Jaipur Literature Festival round-up: Speaking of women, for women, by women but will there be action next?

The eleventh edition of Jaipur Literature Festival that took place at the Diggi Palace Hotel came to an end. The diverse blend of literature, ideas and culture gave an engaging and entertaining experience to every book lover.

Written by Ishita Sengupta | New Delhi | Published: January 30, 2018 12:06:14 pm

Jaipur Literary Festival ends with the closing debate on MeToo. (Source: Jaipur literature festival/Facebook)

The annual literary extravaganza that takes place in Jaipur every year finally came to a close on January 29. While the festival had an eclectic line of speakers, the theme this year was fairly evident. The topic of the sessions and the speakers discussed the increasing need for dissent and to be provided with an environment that allows the presence of a contrarian’s voice. The festival also heavily focused on women, their writings and how science might have had got them wrong. In the closing debate Manu Joseph, Ruchira Gupta, Vinod Dua, Sandip Roy, Pinky Anand and Bee Rowlatt debated and discussed ‘#MeToo: Do men still have it too easy?’

The session, moderated by Namita Bhandare, was largely lopsided. It started with Gupta’s impassioned speech and was followed by Joseph who, without revealing which side he is speaking for, said, “To be a man today is like walking to a play without a rehearsal. You don’t know what to do anymore.” Anand, on the other hand, tried to examine if there is a way beyond the binaries that exists. “I believe very strongly in society. If somebody does wrong, I as a lawyer believe hang them, condemn them, take it all the way through. But if there is a possibility of innocence, you should give the man a chance.” She referred to the instance where Peepli Live director Mahmood Farooqui was acquitted in a rape case.
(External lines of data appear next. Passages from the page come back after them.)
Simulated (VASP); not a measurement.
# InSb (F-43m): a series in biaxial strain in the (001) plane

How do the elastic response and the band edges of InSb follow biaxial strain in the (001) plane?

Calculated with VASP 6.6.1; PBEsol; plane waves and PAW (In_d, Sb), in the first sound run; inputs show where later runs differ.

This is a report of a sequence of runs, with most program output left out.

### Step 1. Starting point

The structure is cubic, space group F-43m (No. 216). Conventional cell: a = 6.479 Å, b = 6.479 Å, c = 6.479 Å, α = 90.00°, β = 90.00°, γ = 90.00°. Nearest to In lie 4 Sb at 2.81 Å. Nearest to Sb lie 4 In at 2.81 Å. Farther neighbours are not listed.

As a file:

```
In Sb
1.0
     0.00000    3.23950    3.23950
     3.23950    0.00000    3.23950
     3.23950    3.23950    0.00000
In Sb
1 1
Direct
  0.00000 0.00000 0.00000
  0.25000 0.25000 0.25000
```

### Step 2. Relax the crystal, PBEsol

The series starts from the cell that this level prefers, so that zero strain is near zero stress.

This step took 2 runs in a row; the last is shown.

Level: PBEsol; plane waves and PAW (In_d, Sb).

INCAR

Roy, whose speech met with thunderous applause spoke vociferously for the #MeToo movement although he admitted to being initially sceptical. However, it was after his niece posted with the hashtag on social media that it stirred him. He confessed that he avoided social media thereafter fearing reading similar instances from women he knows. Later, he succinctly out forth why men still have it easy.

“Look at the number of women who had to come forward before Harvey Weinstein fell,” he said. Speaking on the Vishaka guidelines, Roy said that while they are necessary to deal with the aftermath of sexual harassment, it is important to ask, “how to pre-empt sexual harassment instead of dealing with the aftermath?” In the course of his speech, Roy also said that while the perpetrator should be held responsible, those who remain mute spectators should also be held guilty.

“The bystanders and the perpetrators are not the same thing. But that does not mean one gets to let off the hook.” Rowlatt, on her part, infused her speech with sarcasm and wit and took a dig at Joseph, albeit in jest. “Men should listen. If you are saying that you have not done anything, then you are not listening. You have not heard of a single word of the #MeToo movement. Dua, on his part, said that men are still getting it easy outside the virtual world, owing to their sense of entitlement.

In the festival this year, there has been a discernible tendency to speak of women, about women and for women. Young women writers such as Rupi Kaur and Gurmehar Kaur spoke for the first time and enthralled spectators. Celebrated female authors like Nayantara Sahgal and Amy Tan also commanded quite an audience. But while the discourse on dissent and women’s rights continue on the stage and in smaller circles, as is mostly the case, it remains to be seen if actions follow words.